Hi Chris & All,
I guess I don't understand Chris' math:
My various 6 Volt batteries are all approximately 200 amp hour.
So 6 of them in series, Elec-Trak gives me 36 volts at 200 amp hours.
If I added another 2 of the 6 volts batteries at 200 Amp hours, in series,
I
would have 48 volts at 200 amp hours.
If instead, I added a 12volt gel cell / agm / etc type battery, (which is
typically around 100 amp hour in the same size case as the 6 volt Trojan
and
others,) in series with the 36 volt Elec-Trak pack, I would have 48 volts
at
ONLY 100 amp hours.
Then I would have a dead 12v battery, and my main electrak pack still half
charged (with 36 v output), with another 100 ah worth of energy.
Did I miss something (like a rear battery box with 6 more 6v trojan
batteries, AND a huge 200 pound, 12 volt @ 400 ah AGM battery in your
system, or was this (your 400 ah number) a typo?
John (battery 'farmer', who recently watered & charged all 43 of his
batteries, in various electric cars & tractors, etc)
----- Original Message -----
From: "Christopher Zach" <czach computer org>
To: <ev listproc sjsu edu>
Cc: <elec-trak cosmos phy tufts edu>
Sent: Monday, November 15, 2004 3:44 PM
Subject: (ET) Re: How to drive my shredder?
An APC Smart-UPS 2400 is what you want. They can power just about anything.
The issue though is they typically have 4 12 volt 17ah batteries, so not
much capacity. I typically just toss mine in the back of the Elec-Trak
in the weight box and go with it for heavy chainsaw work.
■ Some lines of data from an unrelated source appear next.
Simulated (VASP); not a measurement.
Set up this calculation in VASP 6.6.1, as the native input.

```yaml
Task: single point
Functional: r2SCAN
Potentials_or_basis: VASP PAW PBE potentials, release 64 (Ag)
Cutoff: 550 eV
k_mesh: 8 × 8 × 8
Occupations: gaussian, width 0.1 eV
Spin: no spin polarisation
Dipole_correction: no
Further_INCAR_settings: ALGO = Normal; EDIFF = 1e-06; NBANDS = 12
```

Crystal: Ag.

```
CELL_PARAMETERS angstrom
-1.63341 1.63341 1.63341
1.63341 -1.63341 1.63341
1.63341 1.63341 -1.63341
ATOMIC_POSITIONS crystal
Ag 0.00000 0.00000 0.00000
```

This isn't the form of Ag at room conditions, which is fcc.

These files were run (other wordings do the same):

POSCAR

When I need longer term power I do something "bad". I take a 100ah AGM
battery, put it in *series* with the Elec-Trak's 36 volts of floodeds,
and run it all into the 48 volt input on the 2400. I charge the
batteries seperately, and I watch for spread using my battery monitors,
but it gives you basically 400ah at 48 volts to play with.